The ongoing capitalist crisis has been managed by oppression of the working class and it has been successful in ensuring that the workers paid the bankers debt, yet there is a cost to pay in terms of the decay of political structures. Fianna Fail, once the party of government, has been reduced to a shadow. The new national government is strengthened in the short term but weakened in the longer term because there is no longer a serious opposition party with some choice of political programme. The myth of parliamentary democracy is torn away and weakens the illusions of workers in the pro-capitalist parties.
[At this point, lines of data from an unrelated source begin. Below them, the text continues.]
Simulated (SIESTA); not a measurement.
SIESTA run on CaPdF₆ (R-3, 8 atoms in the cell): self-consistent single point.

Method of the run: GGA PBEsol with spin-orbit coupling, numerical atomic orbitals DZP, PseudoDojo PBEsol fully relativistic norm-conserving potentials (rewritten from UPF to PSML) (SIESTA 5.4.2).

But this is bad news for the self-proclaimed left groups also. The Labour Party, themselves decimated by their support for austerity, are trying to claw their way back to the standard position as junior partner in a capitalist government. Sinn Fein are attempting to transition from an old leadership backed by the authority of the IRA towards a more liberal and right wing position. They are out of government in the North and have no prospect of returning. They suffered a setback in the recent presidential elections, and have seen a split to the right around the issue of abortion. The party is skipping and jumping between presenting itself as the main component of a future right wing government coalition and, on the other hand, signalling that it is at heart still a party of the left and willing to protest the right. A delayed election robs them of momentum and allows for greater fragmentation. As for the socialist groups and the independents, they bump along at the bottom of the poll, unable to convince the majority of the population that a programme of parliamentary reformism will be successful.
The lack of alternative does not end at the gates of the Dail. The trade unions have been leading lobbying exercises and demonstrations meant to resolve the crises in housing and in health. The formation of what is in reality a national government and the lack of even minimal reform to accommodate the new arrangement between the major parties means that lobbying exercises can have only a very limited effect. The whole reformist effort that has tended to blunt protest across the past decade is now running into the buffers.
There are small but significant signs that events are going to slip outside the network of partnerships that link Irish capital and the trade union leadership. So a mass campaign that halted with the withdrawal of the abortion question from the constitution and accepted quite limited legislation has not seen the issue closed down but has seen further discontent around continued links between church and state in the health services. Pleadings at the gates of the Dail around housing were followed by a government plan that will feed vulture capital and landlordism and smoother the path towards a mass giveaway of public land. However protests have not ended and we now have a context of terrorism by paramilitary forces employed by the landlords in evictions and direct action by communities to force them back.
The situation today will not stand still. The original confidence and supply arrangement was an attempt by Micheál Martin to avoid the bear trap of coalition. The history of recent times is littered with the corpse of junior partners in reactionary governments that acted as sacrificial anode for the major government party. The renewed confidence and supply agreement, his failure to win any concessions in the current negotiations means that Fianna Fail has been reduced to the junior partnership status he was trying to avoid without even the cabinet posts and patronage that are the lifeblood of capitalist parties. The possibility of reviving Fianna Fail must go downhill.
There are very large question marks over the ability of Sinn Fein to present itself as the new Fianna Fail and in any case their ambition is for that very target of junior partnership in coalition that has doomed parties in the past. The schemes of the left for a left unity government that would have to be built in conjunction with Sinn Fein have turned to dust. The promise to use the Dail to mobilise on the streets has been turned on its head and is now mobilising on the streets to gain more parliamentary clout. In the absence of any commitment to independent action by the workers there appears to be no realistic strategy for a general mobilisation.
As Yeats said in another context: "things fall apart, the centre cannot hold." The constant grinding of capitalist decay is eroding both the mechanisms of government rule and the standard responses of petition and reform.
At the end of the day reformism
is based on the belief that the working class will never respond or turn
to revolution. We are ready seen preliminary stirrings that will disprove
these nostrums.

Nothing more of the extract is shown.